Show and Tell started at a a school in Gander, Newfoundland, when I asked the kids to help me make up a story.
Well the story they made up was about finding a baby in the school and calling the principal, who yelled at the baby, a policeman who arrested the baby, a doctor who stuck the baby full of needles, a fireman who squirted water at the baby, and a nurse who threw the baby out the window and finally a mother who came and took the baby home.
I was interested in this story. I knew I couldn’t make it into a book the way it was, but the kids really seemed to enjoy having the baby get into trouble. So I kept telling it and telling it and telling it and it started to change a lot.
Finally, it got mixed up with another story I had about a little girl who went to a doctor and the doctor kept trying to stick her with bigger and bigger needles.
I had made this one up for my daughter Julie when she first went to get her allergy shots.
She said that she was going to be very brave and that it would be no problem; but when the doctor actually pulled out the needle, Julie screamed and ran out the back door of the doctor’s office and I had to chase her around the doctor’s backyard and tackle her like we were playing football.
Well I carried her back in and I had two nurses hold her still while the doctor gave her an allergy shot.
When she was done with that I thought she could use a needle story so I made up this story about a bigger and bigger needle. Well that story got mixed up with the story about finding a baby at school.
Anothr big change came after about 5 years of telling. I wanted to make up a story about a kid and I said “What’s new with you?” and he said “I have a new baby. A new baby brother.”
And all of a sudden it struck me that of course the baby in Show and Tell should be the young sibling of somebody in the class.
With that the story finally settled down and became the story pretty much like the story that’s in the book.
By that time it was quite unclear who should be in the story because so many people had been involved in making it. I decided to use two kids who live down the street from me named Sharon and Ben. They play with my kids all the time.
When it came time to actually do the book, Annick Press asked me to change around the ending a little bit.

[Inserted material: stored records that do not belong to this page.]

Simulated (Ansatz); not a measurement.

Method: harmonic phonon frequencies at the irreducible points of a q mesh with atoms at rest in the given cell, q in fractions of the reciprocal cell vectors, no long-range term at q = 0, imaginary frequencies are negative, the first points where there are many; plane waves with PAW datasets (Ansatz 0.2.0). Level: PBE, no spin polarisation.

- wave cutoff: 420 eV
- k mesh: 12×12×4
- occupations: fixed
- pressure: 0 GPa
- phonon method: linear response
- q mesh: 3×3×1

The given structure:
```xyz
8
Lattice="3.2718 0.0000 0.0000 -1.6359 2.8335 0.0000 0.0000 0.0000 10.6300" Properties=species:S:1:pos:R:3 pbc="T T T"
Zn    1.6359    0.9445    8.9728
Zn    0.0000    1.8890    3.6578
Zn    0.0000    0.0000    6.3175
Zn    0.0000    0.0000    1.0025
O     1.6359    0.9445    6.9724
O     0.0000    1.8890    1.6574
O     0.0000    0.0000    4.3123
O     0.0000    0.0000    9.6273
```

It turned out that Michael Martchenko could do some neat things with the pictures that I couldn’t do while I was storytelling. When I told the story it ends with the principal going “WAAA, WAAA, WAAA” because he is going to get a needle. But if you read the book you will see that it goes on from there.
But all the last couple of pages of the book wouldn’t work without the pictures. So when I tell the story I don’t use that part at all.